Thursday, May 2, 2013

I believe in a thing called love

As a behavioral neuroscientist, the bulk of my scientific data comes directly from the actions of animals. My experience thus far is predominantly from my graduate training in preclinical traumatic brain injury with rats. The tasks I perform with the animals can be as hands-off as activity monitoring (a motor and anxiety measure where the subject is simply placed into a box) or as intimate as forelimb placing (significantly restraining the animal and moving them about a plexiglass plate to stimulate their whiskers to examine reflexes). Despite the 'intimacy' of the task, handling and becoming familiar with the animals is a standard practice before using animals in a study, although its implementation differs wildly across researchers and is seldom mentioned in Methods sections.

The primary goal of handling is to make the animals familiar enough with the handler/researcher that they can satisfactorily perform the behavioral tasks that will be asked of them. At first, this means acquainting the animal with simply being touched, as many animals sit in tiny boxes without social stimulation of any kind as they await use in a study. Later, handling can mean manipulating the hands and feet of the animal, or even getting them used to being held in one's arms. 

But when I first started working with rodents, I was told not to get too emotionally close to the animals. "Don't get attached," was uttered on dozens of occasions by lab members at every level of training. Indeed, the practice of endearingly naming one's subjects is usually the sign that one isn't long for the scientist career.

Sure enough, I named one of my first subjects, a female retired breeder, because of her insatiably sweet yet voraciously intelligent behavior. Sure, "Number Seven" sung in a baby voice isn't a name by the strictest definition since its true label was AS-7, but I loved this animal. Just as everyone had told me not to do. When the day came to sacrifice the animal, my first on my own, I tried to hide how difficult it was for me. I shut the door after I was finally able to administer the euthanasia agent. I shut the door and I cried as I watched the animal die.

It would be almost three more years before I would bestow nicknames on animals again. But this time, I'm much more conscious of what that endearment means. Since then, I have been passionate - nay, outspoken - about how important it is to treat these precious animals with care, rather than data-producing meat sacks. When given the opportunity with my postdoctoral position, I was quick to insist that basic animal care include more enrichment items (for example, we now use nestlets and paper mouse houses). I insist that animals are never singly housed, unless necessitated by health concerns.

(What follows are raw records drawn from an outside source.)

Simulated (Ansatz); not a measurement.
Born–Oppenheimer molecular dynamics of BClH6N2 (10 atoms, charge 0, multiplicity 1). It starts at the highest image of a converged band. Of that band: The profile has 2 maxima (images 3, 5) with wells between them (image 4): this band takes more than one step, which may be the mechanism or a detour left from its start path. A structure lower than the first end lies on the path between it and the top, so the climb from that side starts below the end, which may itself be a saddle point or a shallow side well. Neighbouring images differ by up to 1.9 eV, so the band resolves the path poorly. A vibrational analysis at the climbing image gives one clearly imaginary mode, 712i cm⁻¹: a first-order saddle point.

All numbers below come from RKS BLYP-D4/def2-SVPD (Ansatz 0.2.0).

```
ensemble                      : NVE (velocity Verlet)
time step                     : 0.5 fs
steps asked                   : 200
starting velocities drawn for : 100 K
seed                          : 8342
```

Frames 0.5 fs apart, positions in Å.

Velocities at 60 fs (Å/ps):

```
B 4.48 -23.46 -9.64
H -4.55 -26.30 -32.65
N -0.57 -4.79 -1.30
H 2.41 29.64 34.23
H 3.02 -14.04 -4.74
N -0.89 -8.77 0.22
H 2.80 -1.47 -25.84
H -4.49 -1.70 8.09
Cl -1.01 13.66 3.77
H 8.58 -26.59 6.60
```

I fear that the dire need to produce research littered with p-values below .05, we forget that science should be the pursuit of truth. If our animals are truly modeling the human phenomena, we need to commit to that by treating them as preciously. Anything less is a conscious disassociation with sufficiently rigorous research. Why do some researchers forgo enrichment items for their animal subjects? Because the improvement of the reprehensibly impoverished environment is sufficient to endanger hopeful significant differences among experimental groups.

Scientists shouldn't be so afraid to not find significant differences that they allow subpar care of their animal subjects. I dream about a science that embraces and supports good, rigorous, and creative work. I also dream about manuscripts that write themselves. Sigh... another day, another day.